Pro Poker Tip: Betting out to control pot size

Filed under: Poker News & Views,pro tips — Mike @ 5:35 pm

Kelly Kim is in the final table of the November 2008 WSOP

Intuitively, it would seem that checking and calling is the best way to keep a pot small when you’re uncertain as to whether or not you have the best hand. And often, that’s the case. But believe it or not, betting out can sometimes allow you to get to the showdown cheaper than checking. If your goal is to control the size of the pot, sometimes voluntarily putting chips in will actually keep the pot smaller than passively putting chips in only after your opponent does.

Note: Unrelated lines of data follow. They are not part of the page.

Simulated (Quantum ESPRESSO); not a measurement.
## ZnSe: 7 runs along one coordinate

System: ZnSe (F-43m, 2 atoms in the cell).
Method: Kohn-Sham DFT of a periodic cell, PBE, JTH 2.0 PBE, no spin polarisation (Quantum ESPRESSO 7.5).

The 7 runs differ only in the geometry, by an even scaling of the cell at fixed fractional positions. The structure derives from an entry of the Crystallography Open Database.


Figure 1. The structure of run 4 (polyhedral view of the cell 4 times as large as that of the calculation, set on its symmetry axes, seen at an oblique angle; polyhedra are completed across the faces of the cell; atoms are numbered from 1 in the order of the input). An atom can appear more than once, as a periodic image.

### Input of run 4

Here’s an example from a hand that I played during this year’s World Series of Poker Main Event that will illustrate this tactic. The blinds were 12,000/24,000 and I opened for 60,000 on the button. Usually when you open for 2 1/2 big blinds like that, especially on the button, it portrays some strength. In this case, I only had Q-J of hearts. The small blind called and the big blind folded.

The flop came A-10-rag; he checked, I bet 65,000 and he called. The turn card was a Queen – making me second pair – and he checked. This was the key moment in the hand. I decided to bet 100,000. I did this for pot control: I didn’t want to call a bet of 150,000 or 200,000 on the river, so I made a smaller bet at that point expecting it to freeze him on the river with most hands.

Let’s say my opponent had A-3. My small bet on the turn made it look like I had a strong hand and was milking him, wanting him to call. There was no way he could bet on the river with an Ace and no kicker; he was just as happy as I was to see a free showdown at that point.

It’s also important to note our stack sizes. I started the hand with about 600,000 in chips and he was deep, with about 1.5 million. By betting 100,000 on the turn, meaning I had committed more than one-third of my stack, he couldn’t try a bluff raise because it was too likely that I was pot-committed. On top of this, I had established a tight image and he had to respect the likelihood that I had a real hand. If he had come over the top, I would have found out that I was beat for a relatively cheap price.

The main goal of the turn bet was to get me to the showdown for 100,000 instead of a larger amount. If I’d checked there, with about 280,000 in the pot, he could very well have had Ace-baby, and my check would have told him that I didn’t have an Ace. He then could have easily bet about 150,000-200,000 on the river to extract value from me. He was looking for an amount that I might have paid off with a Queen or what looked like a bluff. If he had Ace-baby and opted for the 200,000-chip bet, I would have saved 100,000 by betting out on the turn.

Obviously, he could have thrown a wrinkle into the plan by moving all in on the river. Again, this is a situation where you have to incorporate image, and I’d been playing real tight to that point – he was just as scared of me as I was of him.

What if I did have him beat with the Queen? Let’s say he had J-10 or K-10; he would have been priced in to call, and I wanted him to – I needed to pick up the extra 100,000 for my stack. I was willing to take the risk of seeing the river because he only had five or six outs.

Against other players who are capable of seeing the river card and just moving in, I might have tried a different strategy, like playing real small ball and checking the turn while being prepared to pay off 175,000 on the river. But against this guy, I knew for sure he was going to check the river unless he made trips or a straight.

As it turned out, I never saw his hand. He checked the river, I checked behind. He was disgusted when I showed him the Queen, so it was obvious that he had a 10 and I turned him. But he couldn’t have just had a 10. For him to have called with a 10 on the turn he needed to have a straight card there – he either had to be holding J-10 or K-10. And that was exactly the hand I wanted to be up against on the turn.

This situation was very circumstantial because it was based on stack size and image, which are very important in live tournaments. Because of the size of my chip stack, I was playing really tight and couldn’t afford to get out of line. I couldn’t see many flops. I played with this opponent for a while to set up this play, and I knew it was the perfect situation for it. I wanted to get to a showdown because I thought queens could have been the best hand, but didn’t want to pay 200,000 in the end to find out.